Alright, that's cool, but why didn't you post that to begin with? I immediately caught what you meant by "ethical", and I immediately saw what the program did. I can't possibly fathom why the node approver didn't see that.

Anything suspected to be malicious does NOT go over well here. In the olden days, a thread like this would have been nuked - that means it wouldn't even go under the normal review process to be deleted, with a record of it remaining. The admins would make it just *disappear*. Its happened to me before, a few years ago over what I thought was some innocent networking code. (This node wasn't deleted under the normal review process because I was pretty sarcastic in my consideration - I often forget that people here don't get sarcasm. It kind of sucks for you, the rep would have probably wouldn't have gone under a -5 if it had been reaped.

Anyways, the quality of the code isn't too shabby. Lurk a bit, and don't try to imply that you're some sort of cracker next time, ok? :)


Comment on Re^3: A (highly) "ethical" use for for Perl
Re^4: A (highly) "ethical" use for for Perl (how not to consider)
by tye (Cardinal) on Dec 23, 2004 at 05:16 UTC

    Then next time don't consider it with a reason of "useless". "Useless" doesn't tell me anything bad about a node. It tells me that the person considering the node could not think of much good about it but also was at a loss to actually describe anything bad about it.

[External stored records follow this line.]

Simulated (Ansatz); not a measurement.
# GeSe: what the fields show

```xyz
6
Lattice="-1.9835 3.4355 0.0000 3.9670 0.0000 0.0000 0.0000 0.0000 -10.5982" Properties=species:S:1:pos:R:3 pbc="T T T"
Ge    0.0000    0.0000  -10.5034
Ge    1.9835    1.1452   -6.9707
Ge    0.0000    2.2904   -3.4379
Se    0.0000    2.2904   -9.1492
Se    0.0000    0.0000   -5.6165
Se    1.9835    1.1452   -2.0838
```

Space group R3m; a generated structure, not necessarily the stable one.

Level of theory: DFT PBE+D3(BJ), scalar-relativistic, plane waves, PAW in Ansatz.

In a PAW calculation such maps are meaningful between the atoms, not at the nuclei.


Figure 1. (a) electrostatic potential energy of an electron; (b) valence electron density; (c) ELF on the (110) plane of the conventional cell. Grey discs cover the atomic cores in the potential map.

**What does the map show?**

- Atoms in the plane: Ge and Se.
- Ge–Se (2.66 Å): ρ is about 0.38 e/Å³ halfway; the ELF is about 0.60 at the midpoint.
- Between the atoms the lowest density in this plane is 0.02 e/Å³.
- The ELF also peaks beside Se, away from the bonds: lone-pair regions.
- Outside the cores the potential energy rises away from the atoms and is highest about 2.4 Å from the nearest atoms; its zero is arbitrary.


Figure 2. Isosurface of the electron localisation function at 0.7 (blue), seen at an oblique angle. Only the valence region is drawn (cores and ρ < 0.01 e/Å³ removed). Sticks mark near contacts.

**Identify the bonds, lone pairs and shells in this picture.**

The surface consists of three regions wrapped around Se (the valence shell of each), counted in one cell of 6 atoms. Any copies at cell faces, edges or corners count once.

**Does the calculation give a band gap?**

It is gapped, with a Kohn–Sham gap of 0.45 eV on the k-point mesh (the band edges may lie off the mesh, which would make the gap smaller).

    And the person doing the considering is the one who must take the most care in evaluating what should be done. So if the considerer can't come up with any offense beyond "useless", my first reaction is to want to remove the consideration. When I investigated this one, I saw a reply from the considerer and it just emphasized the "useless" angle and went on to claim to not even know what the code did. So voting "keep" was an easy choice for me since "deleting" should require "harm".

    - tye        

      You know, it sounds like our consideration system is really, really, really broken.

        Or at least, like a lot of people mix up the purposes of downvoting and reaping.

        Makeshifts last the longest.

Re^4: A (highly) "ethical" use for for Perl
by blazar (Canon) on Dec 23, 2004 at 10:12 UTC
    Alright, that's cool, but why didn't you post that to begin with? I immediately caught what you meant by "ethical", and I immediately saw what the program did. I can't possibly fathom why the node approver didn't see that.
    As I already wrote, I thought in fact that it was self-explanatory. And (IMO) funny because of the sarcasm, and FWIW, not really malicious...
    Anything suspected to be malicious does NOT go over well here.
    <SNIP>
    was some innocent networking code. (This node wasn't deleted under the normal review process because I was pretty sarcastic in my consideration - I often forget that people here don't get sarcasm. It kind of sucks for you, the rep would have probably wouldn't have gone under a -5 if it had been reaped.
    Well, as hinted above this is not really malicious. It's a kind of joke: of course this thing won't run forever. We only do want to see his reaction, but we do not want to do any harm to him: the sysadmins could have done much worse things, had they really wanted.

    All in all I'm still astonished at the kind of feedback I got: indeed I'm used to think of a Perl-addict as a person with a great sense of humor, so it definitely surprises me that people don't get sarcasm here. Also because in other Perl-related contexts it seems to me that they definitely do: for example in clpmisc, where the sarcasm of some of the most resourceful regulars is often mistaken for harshness towards newbies...

    Anyways, the quality of the code isn't too shabby. Lurk a bit, and don't try to imply that you're some sort of cracker next time, ok? :)
    Indeed I will. However at the cost of being repetitive, I'd like to stress that it didn't seem to me so harmful after all. Well, definitely it isn't! And OTOH what's more important, I think it's fundamentally well written (although there's certainly room for improvements) but even more importantly it was a strong motivation for me to learn better about message handling and process management techniques.